Snowplow Event Recovery EMR Errors


#1

Hi,

I’m trying to get Event Recovery working following the release last month.
However when I follow the steps in the docs I’m unable to get the step to execute on EMR.
If I supply the MainClass (as shown in the docs) I get the error:
Unexpected argument: com.snowplowanalytics.snowplow.event.recovery.Main
If I don’t supply that, I get the error:
Exception in thread "main" java.lang.NoClassDefFoundError: org/apache/spark/SparkConf

The cluster was created with the following config:
aws emr create-cluster --release-label emr-5.19.0
–instance-groups InstanceGroupType=MASTER,InstanceCount=1,InstanceType=m4.large InstanceGroupType=CORE,InstanceCount=1,InstanceType=m4.large
–use-default-roles
–ec2-attributes SubnetIds=,KeyName=snowplow-ec2
–applications Name=Spark Name=Hadoop
–name=“Snowplow Event Recovery”
–log-uri s3://snowplow/logs

Are there any known issues around this or anything obvious I’m likely to have missed?


#3

Hey @irufus,

I think the cli example in the readme is wrong, here’s what we use internally:

  • jar: command-runner.jar
  • args:
[
  "spark-submit",
  "--class", "com.snowplowanalytics.snowplow.event.recovery.Main",
  "--master", "yarn",
  "--deploy-mode", "cluster",
  "s3://snowplow-hosted-assets/3-enrich/snowplow-event-recovery/snowplow-event-recovery-spark-0.1.0.jar",
  "--input", "hdfs:///local/to-recover/",
  "--output", "hdfs:///local/recovered/",
  "--config", "..."
]

Just logged an issue to that effect: https://github.com/snowplow-incubator/snowplow-event-recovery/issues/22


#4

Thanks @BenFradet!
That got things moving - the step is running now. I’ll try and address that PR later on tonight if it’s still open then.
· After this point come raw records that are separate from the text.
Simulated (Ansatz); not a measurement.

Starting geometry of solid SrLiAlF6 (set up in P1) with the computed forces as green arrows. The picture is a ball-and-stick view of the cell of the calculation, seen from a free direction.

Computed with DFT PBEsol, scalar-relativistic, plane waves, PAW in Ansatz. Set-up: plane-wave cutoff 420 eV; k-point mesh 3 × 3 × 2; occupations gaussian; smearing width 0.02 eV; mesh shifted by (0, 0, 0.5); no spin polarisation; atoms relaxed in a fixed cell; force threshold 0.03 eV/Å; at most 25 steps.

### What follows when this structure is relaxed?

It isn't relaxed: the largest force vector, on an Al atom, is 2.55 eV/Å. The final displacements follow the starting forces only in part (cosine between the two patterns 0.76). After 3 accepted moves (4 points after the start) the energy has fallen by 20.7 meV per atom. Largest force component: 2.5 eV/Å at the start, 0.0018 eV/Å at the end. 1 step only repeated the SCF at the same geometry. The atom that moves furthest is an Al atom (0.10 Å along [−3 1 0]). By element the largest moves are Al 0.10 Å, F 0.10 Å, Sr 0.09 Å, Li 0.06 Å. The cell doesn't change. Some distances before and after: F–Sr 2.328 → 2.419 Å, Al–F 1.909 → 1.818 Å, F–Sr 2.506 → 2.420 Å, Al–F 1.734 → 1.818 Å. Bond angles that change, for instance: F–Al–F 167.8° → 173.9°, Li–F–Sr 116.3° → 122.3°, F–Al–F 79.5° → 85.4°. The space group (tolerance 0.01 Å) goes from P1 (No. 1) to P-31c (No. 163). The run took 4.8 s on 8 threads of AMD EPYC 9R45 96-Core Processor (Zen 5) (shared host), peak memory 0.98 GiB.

I’m still having issues though if you can help.
I’m seeing the step running but it doesn’t finish. All I can see in the available logs are messages saying that it’s running (in the stderr logs for some reason?):
19/02/19 17:46:17 INFO Client: Application report for application_1550597023778_0001 (state: RUNNING)
And in the controller logs:
INFO Synchronously wait child process to complete : hadoop jar /var/lib/aws/emr/step-runner/hadoop-...
INFO Process still running

I’m seeing nothing output, the output directory hasn’t been created etc

I’m testing this on a small amount of data, so I wouldn’t expect the job to take more than a few minutes to run. Even with invalid config I’d expect the job to complete with nothing recovered?
Don’t if it makes a difference - but my input and output are S3, not HDFS. Though I assumed it was fine given I received an exception about the output already existing if I created it beforehand.


#5

Hey @irufus,

Internally, we only read/write from/to HDFS and we use s3-dist-cp for HDFS <=> S3, so I wouldn’t be able to advise.

However, we’re keen on hearing what you find out!


#6

It was just the configuration of the EMR cluster - changed that to match the cluster we use for the ETL job and it completed in about a minute :slight_smile:

Thanks for the help @BenFradet!